A Comparison of Binary Feature Vector Matching Algorithms
Feature Matching Algorithm Comparison
This post offers a comparison of the following binary feature matching algorithms:
- Brute force Hamming distance comparison
- Hamming distance embedding Binary Search Tree (HBST)
- FLANN with Multi-Probe Locality Sensitive Hashing (LSH)
- FLANN with k-d trees
The feature detection and matching C++ code can be viewed here. For all algorithms except for HBST, the OpenCV implementations are used. For HBST, srrg_hbst is used.
Procedure
First, /$N=500/$ ORB features are detected in the two following images:


Then, the features are matched with each of the algorithms. A distance threshold is applied to reject matches with large distances between the matched descriptor vectors. Here is a sample of /$N=500/$ features matched with HBST (only 104 features were successfully matched after distance thresholding was applied):

This is repeated with /$N*2/$ features all the way up to /$N=64,000/$ features.
Results
Matching speed
The matching time versus /$N/$ detected features is plotted below:
For /$N<2,500/$ detected features, Brute force Hamming distance matching is faster than all of the other algorithms because it does not have to build an index. But for values of /$N>=2,500/$, the other algorithms win out because the time to build an index is balanced out with the speed of the search using the index.
For values of /$2,500<=N<=16,000/$, FLANN with multi-probe LSH is the fastest, followed closely by HBST. But for values of /$N>16,000/$, HBST is consistently the fastest matching algorithm, followed by FLANN with multi-probe LSH, then FLANN with k-d trees.
Number of matches
The number of matches versus /$N/$ detected features is plotted below:
Because it performs a complete search, Brute-force Hamming consistently provides the most matches that pass the distance threshold, followed very closely by FLANN with multi-probe LSH.
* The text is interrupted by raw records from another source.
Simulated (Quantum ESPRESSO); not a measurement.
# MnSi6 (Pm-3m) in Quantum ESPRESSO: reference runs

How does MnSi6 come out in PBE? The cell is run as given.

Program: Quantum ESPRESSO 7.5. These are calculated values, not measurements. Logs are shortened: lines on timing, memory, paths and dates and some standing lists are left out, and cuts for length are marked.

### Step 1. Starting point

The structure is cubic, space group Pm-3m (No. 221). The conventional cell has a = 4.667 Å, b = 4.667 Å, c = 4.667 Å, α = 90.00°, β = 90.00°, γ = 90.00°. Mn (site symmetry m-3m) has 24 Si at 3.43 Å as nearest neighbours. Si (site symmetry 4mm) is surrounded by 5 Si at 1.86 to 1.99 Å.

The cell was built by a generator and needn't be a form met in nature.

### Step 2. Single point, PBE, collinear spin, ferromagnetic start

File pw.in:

HBST provides fewer matches than both of the top performing matchers, but what it lacks in number of matches it makes up in speed for large values of /$N/$ detected features.
FLANN with k-d trees fails to make accurate matches when filtering with a distance threshold.
Conclusion
For small values of /$N<2,500/$ features to match, use Brute-force Hamming distance matching.
For large values of /$N>=2,500/$ features to match, use either HBST or FLANN with multi-probe LSH.